Table 4. Descriptive and limited quantitative comparison with state-of-the-art methods for localization on driving map. Our method achieves better results with a topological representation that exploits graph neural networks. Note that “Metric” and “Non-Metric” indicate that the location is given by a numerical representation in a Cartesian coordinate system, and a non-numerical representation, such as a node or edge in a graph-structured map.

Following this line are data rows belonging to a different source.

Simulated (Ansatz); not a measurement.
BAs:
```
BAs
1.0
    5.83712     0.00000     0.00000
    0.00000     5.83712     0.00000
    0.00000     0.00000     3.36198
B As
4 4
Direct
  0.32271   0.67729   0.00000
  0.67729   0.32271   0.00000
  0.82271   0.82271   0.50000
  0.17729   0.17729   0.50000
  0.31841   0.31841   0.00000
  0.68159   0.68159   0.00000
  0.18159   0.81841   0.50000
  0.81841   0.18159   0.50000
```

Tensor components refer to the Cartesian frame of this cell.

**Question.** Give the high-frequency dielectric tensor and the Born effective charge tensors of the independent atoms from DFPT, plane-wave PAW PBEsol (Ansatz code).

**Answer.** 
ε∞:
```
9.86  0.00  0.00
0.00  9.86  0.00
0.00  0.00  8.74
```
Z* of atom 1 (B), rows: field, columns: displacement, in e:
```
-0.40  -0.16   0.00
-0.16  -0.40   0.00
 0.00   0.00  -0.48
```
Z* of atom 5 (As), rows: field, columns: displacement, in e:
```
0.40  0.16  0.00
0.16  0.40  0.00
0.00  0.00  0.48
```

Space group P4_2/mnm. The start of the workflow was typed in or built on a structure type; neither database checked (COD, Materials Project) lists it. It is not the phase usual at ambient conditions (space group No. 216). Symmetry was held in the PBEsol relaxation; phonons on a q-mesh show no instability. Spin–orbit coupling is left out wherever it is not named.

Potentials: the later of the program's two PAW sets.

Method	Model	Map	Localization	Initial Position	NN	Input	Accuracy
2013 OpenStreetSLAM [35]	MCL	Graph	Metric	✓	✗	Image	∼5 m
2015 Brubaker et al. [34]	State-Space	Graph	Metric	✓	✗	Image	∼4 m
2017 Gupta et al. [36]	Graph Search	Graph	Metric	✗	✗	Image/IMU	∼5 m
2019 Amini et al. [63]	Variational NN	Tile	Metric	✓	✓	Image	−
2019 Chen et al. [7]	CNN+GNN	Graph	Non-metric	✓	✓	RGBD	−
2020 Wei et al. [41]	Seq2Seq	Graph	Non-metric	✗	✓	Motion	95%
2020 Zha et al. [43,64]	RNN	Graph	Non-metric	✗	✓	Motion	93%
2020 Samano et al. [61]	CNN	Tile	Non-metric	✗	✓	Image	90%
		Graph (S)					93.61%
Ours	GNN	Graph (M)	Non-metric	✗	✓	Motion	95.53%
		Graph (L)					87.56%

in a number of descriptive and quantitative aspects for the case when the accuracy measure is defined similarly to ours. The methods that use OSM [34,35,36] all adopt traditional probabilistic frameworks, which is complicated for modeling and inference. The work [7,63] solves localization in the navigation task using image-based deep learning, whereas ours is focused on localization alone based on the path subgraph. The two main studies [41,43] achieve close accuracy in a very small testing area, but our method is tested on a city-size map and can easily be extended to longer trajectories due to the message-passing mechanism of GNN.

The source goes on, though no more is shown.